Any easy way to check if the ChildProcess has exited?

There’s fn wait(ChildProcess) !Term, which blocks until the child has exited. Is there an easy way to get something like

fn wait_now(ChildProcess) !?Term

which doesn’t block, and returns a null if the process hasn’t exited yet?

In case this is an XY problem: I have a bunch of fuzzers, which I want to run in a loop for some time. On a multicore CPU, I also want to run one fuzzer process per CPU. So I’d love to write the code a-la

var fuzzers: [num_cpus]?ChilldProcess = .{null} ** num_cpus;
for (0..60) {
    for (&fuzzers) |*fuzzer| {
        if (fuzzer.* == null) fuzzer.* = spawn_fuzzer_process();
    }

    std.time.sleep(1 * std.time.ns_per_s);

    for (&fuzzers) |*fuzzer| {
        if (fuzzer.?.wait_now()) |exit_code| {
            if (exit_code.is_error() report_error();
            fuzzer.?.* = null;
        };
    }
}
1 Like

“easy way” :smile:

Unix SIGCHLD signal is send to parent when a child dies. By default it does nothing.
Windows have WaitForMultipleObjects.

I haven’t tried so I am not sure about maybe other better alternatives, but I would imagine this could work:

Have 2n+1 processes, 1 main process that fills a queue, n child processes that pull from a queue and start a “grandchild” process to execute the command, then block on the completion of the grandchild, when it’s done pull the next item from the queue or exit if the queue is empty.

That way as long as there is work new processes get started, once the work queue is empty/closed, we (in the worst case) wait for the last “process starter” to complete until they get joined, but this is fine because the starters have done their work already.

The only thing I imagine that might be problematic about that, might be that you have a bunch more processes, but I would have to do some experiments to see whether that is actually a problem. I guess you also have more moving pieces and if your starters could crash in some way then you would have a similar problem again, but if the starter processes don’t fail in 99.9999% of cases then you at least aren’t blocking in the normal case.

Instead of:

Each starter could run in a while loop:

while(queue.popFront()) |item| { // popFront() returns null if the queue was closed by the write end?
    const fuzzer = spawn_fuzzer_process();
    const exit_code = fuzzer.wait_now(); // blocking
    if(exit_code.is_error()) results_queue.pushBack(.{.id=item.id, .code=exit_code});
}
// work queue empty -> exit

The parts I don’t currently know are:

  • whether such a queue could be implemented easy/efficiently via for example io_uring
  • can we reuse something the zig compiler uses, or do we want something with more / other features?
  • are there some details I am unaware of, because I haven’t done any multi threaded/process programming, in zig yet

Until I have done some zig multi process programming, I may have some misconceptions, based on what other languages have hidden via their abstractions.

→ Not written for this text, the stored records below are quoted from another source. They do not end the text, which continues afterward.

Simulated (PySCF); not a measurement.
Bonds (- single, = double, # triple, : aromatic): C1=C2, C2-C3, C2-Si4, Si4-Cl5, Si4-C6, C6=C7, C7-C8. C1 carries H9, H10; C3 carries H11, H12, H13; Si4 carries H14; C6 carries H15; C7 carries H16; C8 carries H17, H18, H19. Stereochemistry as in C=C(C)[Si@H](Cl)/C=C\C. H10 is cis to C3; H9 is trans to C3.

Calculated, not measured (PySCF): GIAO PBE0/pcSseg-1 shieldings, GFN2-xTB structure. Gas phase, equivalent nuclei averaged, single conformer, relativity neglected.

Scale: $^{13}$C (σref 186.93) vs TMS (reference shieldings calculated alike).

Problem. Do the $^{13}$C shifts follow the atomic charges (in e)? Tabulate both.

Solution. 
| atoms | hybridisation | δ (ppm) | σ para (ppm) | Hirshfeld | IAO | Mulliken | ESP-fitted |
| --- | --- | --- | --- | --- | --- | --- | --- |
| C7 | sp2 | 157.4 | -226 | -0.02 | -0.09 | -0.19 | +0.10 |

But beware signal merging. This doc is specifically about waiting for child processes.

Oh, yeah :slight_smile: It’s not easy. I’ve dug up some (pretty old) C code, here is a snippet

void mon_wait_workers(struct monitor *mon)
{
        int status, pid;
        int k;
        /* account for signal merging */
        for (k = 0; k < mon->nworkers; k++) {
                struct worker *w = &mon->workers[k];
                if (!w->pid)
                        continue;
                pid = waitpid(w->pid, &status, WNOHANG);

You have to maintain a list of workers and upon getting SIGCHLD check each child if it has been terminated or not in non-blocking mode.

It seems that there is an easy way: pid = waitpid(WAIT_ANY, &status, WNOHANG);

2 Likes

If you mean “how to check if a child exited without going to sleep” then yes, just do it in non-blocking manner. I meant the machinery with child processes in general.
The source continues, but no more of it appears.